Maine Retiree Pensions

Appropriations Committee meeting scheduled to consider additional spending


The Maine Legislature announced last week that it will reconvene for a single day on May 10 to respond to Gov. Janet Mills’ vetoes of a small number of bills passed by lawmakers in the waning days of session that ended on April 17. In addition, legislative leadership has indicated that they intend to pass new laws on May 10, and recently, we received confirmation of this plan in the form of a scheduled meeting of the Appropriations and Financial Affairs Committee. The meeting will be held on May 7 and will address bills that have been placed on the Special Appropriations Table.
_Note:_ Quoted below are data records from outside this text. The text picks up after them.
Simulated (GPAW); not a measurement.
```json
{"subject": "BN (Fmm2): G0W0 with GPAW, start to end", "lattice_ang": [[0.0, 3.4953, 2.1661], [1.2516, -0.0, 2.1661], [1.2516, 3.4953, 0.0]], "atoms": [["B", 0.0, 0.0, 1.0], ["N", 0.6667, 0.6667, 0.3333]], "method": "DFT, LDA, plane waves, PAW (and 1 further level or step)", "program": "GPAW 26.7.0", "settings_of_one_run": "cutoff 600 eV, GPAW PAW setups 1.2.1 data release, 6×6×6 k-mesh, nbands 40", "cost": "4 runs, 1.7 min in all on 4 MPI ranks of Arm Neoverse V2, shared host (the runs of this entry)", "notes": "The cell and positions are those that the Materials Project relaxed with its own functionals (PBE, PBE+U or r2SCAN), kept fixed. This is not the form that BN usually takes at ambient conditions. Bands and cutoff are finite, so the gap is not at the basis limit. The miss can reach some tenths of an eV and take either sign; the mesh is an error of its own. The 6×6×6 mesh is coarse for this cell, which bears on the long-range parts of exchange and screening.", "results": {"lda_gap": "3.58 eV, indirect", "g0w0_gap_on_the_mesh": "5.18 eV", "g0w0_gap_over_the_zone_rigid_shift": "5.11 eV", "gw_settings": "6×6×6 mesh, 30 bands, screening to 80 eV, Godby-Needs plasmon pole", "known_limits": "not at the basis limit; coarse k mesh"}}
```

The Legislature’s desire to pass new bills on Veto Day stems from an over $11 million remaining in unallocated surplus following passage of the supplemental budget, which they apparently lost track of and forgot to spend. If left unallocated, this money would go to highway projects and future budget stabilization, but our Legislature wants to spend it now. This is a desperate move by Democratic leadership to assert control and capture more spending before they leave office. Furthermore, much of the legislation remaining on the Special Appropriations Table is absurd and simply wasteful.

One is LD 25, “An Act to Provide Indigenous Peoples Free Access to State Parks.” This bill would provide members of any federally recognized Native American tribe with publicly-funded access to all state parks. If LD 25 applied only to tribes that were from Maine, or only to parks with historic value to tribes, the bill might be more reasonable, but it applies to all parks and all tribes. The Navajo Nation is a federally recognized tribe, and their territory was historically entirely in the southwest. Thus, it makes little fiscal sense to allow a Navajo Nation member free access to all state parks simply because they are Native American. 

Another is LD 669, “An Act to Create the Public Art Fund.” This bill would require the state to spend $5 million creating an art fund to support schools, libraries, and government offices in their ability to purchase art. It may be intended to allow schools and libraries to decorate their buildings, but the language here is far too broad. The bill’s definition of art includes “demonstrations” of “activities” and “performing” a “task.” While being flexible on what is or is not art is an important exercise for college professors, using language this broad is utterly inappropriate when $5 million is on the table. 

Other downright strange pieces of legislation on the Special Appropriations Table include LDs 1858, 1621, and 1929. Respectively, these bills would provide public MaineCcare funding for circumcisions, require evaluation of climate effects along racial lines, and require home building contractors to receive a license to operate. While the first two are clearly absurd, the third is not just unnecessary but dangerous considering the massive housing crisis Maine is suffering from and the extra downward pressure this kind of regulation would put on the housing supply.

While the AFA Committee should not pass any bill from the Special Appropriations Table on Veto Day, there is one piece of legislation that would be better than the other options. LD 2143, “An Act to Exempt from Sales Tax the Sale and Delivery of All Residential Electricity” would do just what its title states. This bill would benefit all Mainers significantly by allowing them to keep millions of dollars that the government would have otherwise taken from them in taxes on top of their electricity bills. If the Legislature were to pass any new laws on Veto Day, it should be this. 

However, passing new legislation of any kind on Veto Day would certainly violate Maine Revised Statutes, Title 3 §2. This law reads, “The times for adjournment for the first and 2nd regular sessions may also be extended for one additional legislative day for the purpose of considering possible objections of the Governor to any bill or resolution…”. 

This statute is why we have a Veto Day in Maine and describes exactly what purpose it serves: for the Legislature to address the governor’s vetoes. That’s it, nothing more. Therefore, the Legislature’s behavior clearly appears to be in violation of this law’s language. However, while the Legislature is behaving illegally, nothing can be done to stop them. All we can do is hope that whatever they end up doing does not deal too much damage, or that Gov. Mills will veto it.